U.S. Senator Lamar Alexander (R-TN) today released the following statement about Tennessee’s leadership potential in the development of pollution reducing initiatives that combat climate change following a Senate Committee on Environment and Public Works hearing on “green” jobs.
“Because Tennessee is a biofuels state, reducing carbon dioxide emissions will rejuvenate our farm economy,” said Alexander, after the hearing that discussed jobs that could be created by climate change initiatives. “In today’s economy, we create more jobs than we lose, but many of those jobs are shifting from rural communities to more urban and suburban areas. Climate change legislation that emphasizes biofuels would change this trend and begin to raise family incomes in the rural areas being left behind by globalization.”

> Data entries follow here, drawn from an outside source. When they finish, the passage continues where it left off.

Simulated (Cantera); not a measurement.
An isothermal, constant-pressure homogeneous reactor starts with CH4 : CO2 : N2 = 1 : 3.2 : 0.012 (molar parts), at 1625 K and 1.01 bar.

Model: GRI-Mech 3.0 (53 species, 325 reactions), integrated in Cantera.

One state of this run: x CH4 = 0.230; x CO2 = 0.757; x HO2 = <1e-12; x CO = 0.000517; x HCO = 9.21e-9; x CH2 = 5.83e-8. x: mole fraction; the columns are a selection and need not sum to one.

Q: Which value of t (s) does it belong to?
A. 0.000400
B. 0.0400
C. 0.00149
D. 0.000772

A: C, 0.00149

Alexander, a member of the Senate Committee on Environment and Public Works, said the economic benefit of the Tennessee Biofuels Initiative, a partnership between the University of Tennessee and Oak Ridge National Laboratory, would bring:
• 4,000 new jobs in rural Tennessee counties
• $400 million in new state and local revenues annually
• Additional plants supporting biofuel production would create 3,000 more jobs and $1 billion in additional annual revenue from producing the chemicals used to process biofuels
• $100 million annually in new farm revenue to about 20,000 of the state’s producers
• 1 billion gallons of Grassoline (ethanol fuels) annually at the potential wholesale price of $1.20 per gallon. This level of production would displace approximately 30 percent of Tennessee’s present petroleum-based consumption.
This August, while speaking in Jackson, Tenn., Alexander said “ethanol made from switchgrass could be as big for raising incomes for rural communities in Tennessee as bringing the auto industry was for towns and cities.”
In addition, Alexander said that Tennessee is positioned to be a leader in solar energy. He said Sharp Corporation, the world’s leading manufacturer of solar photovoltaics, has its only U.S. manufacturing facility in Memphis, Tenn. It has created more than 200 jobs and doubled its capacity twice since production began in 2003.
Alexander said that the CLEAN Energy Act, which he supported and which passed the U.S. Senate in June, will take major steps toward diversifying our fuel supply and developing cleaner ways to power our cars and trucks.